Stocks rise after GDP, tech earnings. U.S. stocks are slightly higher this morning following better-than-expected gross domestic product (GDP) data and a busy afternoon yesterday with earnings reports from tech giants. Amazon and Google’s results effectively offset each other, with Amazon disappointing versus expectations but Google beating. Earnings season continues to tilt positive, but the market reaction to fundamentals may become more muted as concerns about trade uncertainty and global growth persist.
Consumers boost second-quarter GDP. Second quarter GDP grew 2.1%, higher than consensus estimates of 1.8%. Consumer activity added 2.9% to overall GDP, while trade and inventories were the biggest drags on growth. On the LPL Research blog later today, we’ll dig into the drivers behind second quarter GDP and outline our thoughts on current growth trends.
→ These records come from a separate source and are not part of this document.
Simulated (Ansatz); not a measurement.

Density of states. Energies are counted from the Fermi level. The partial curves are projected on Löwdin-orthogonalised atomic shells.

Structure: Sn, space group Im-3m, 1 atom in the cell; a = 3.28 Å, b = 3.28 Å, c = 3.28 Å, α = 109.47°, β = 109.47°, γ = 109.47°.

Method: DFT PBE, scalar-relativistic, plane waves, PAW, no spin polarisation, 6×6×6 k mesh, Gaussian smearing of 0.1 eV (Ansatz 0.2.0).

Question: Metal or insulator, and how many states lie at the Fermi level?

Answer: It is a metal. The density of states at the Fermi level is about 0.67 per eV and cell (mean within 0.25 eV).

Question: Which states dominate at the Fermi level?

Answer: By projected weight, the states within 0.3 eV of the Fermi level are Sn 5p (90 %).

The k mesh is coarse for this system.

Markets digest ECB. Global markets initially cheered European Central Bank (ECB) remarks about the potential for a rate cut following the conclusion of its policy meeting yesterday, but reversed course during ECB President Mario Draghi’s press conference, signaling concerns that the ECB wasn’t acting quickly enough on weakening data. Euro and German bund yields initially fell when the ECB released its policy statement but then reversed course, moving higher. Recent reports out of Europe point to increasing recession risk. With the potential size of any policy action becoming more limited by already near-zero rates and a bloated balance sheet, the ECB is trying to find the combination of policy actions that can best support the economy.
Stocks consolidate near 3,000. After gaining about 10% since the end of May, the S&P 500 Index has spent the last three weeks in a tight range near the 3,000 level. However, under the surface, investors are rotating into more cyclical stocks such as financials, while defensive sectors have been lagging (as we highlighted in yesterday’s LPL Research blog post). While pullbacks are always a possibility, the technical picture continues to strengthen, suggesting such pullbacks may be good entry points for suitable investors. On the fixed income side, the 10-year Treasury yield has traded in less than a 25 basis point (0.25%) range since late May, but has not recorded a weekly close below 2%, a technical sign longer-term yields may finally be bottoming.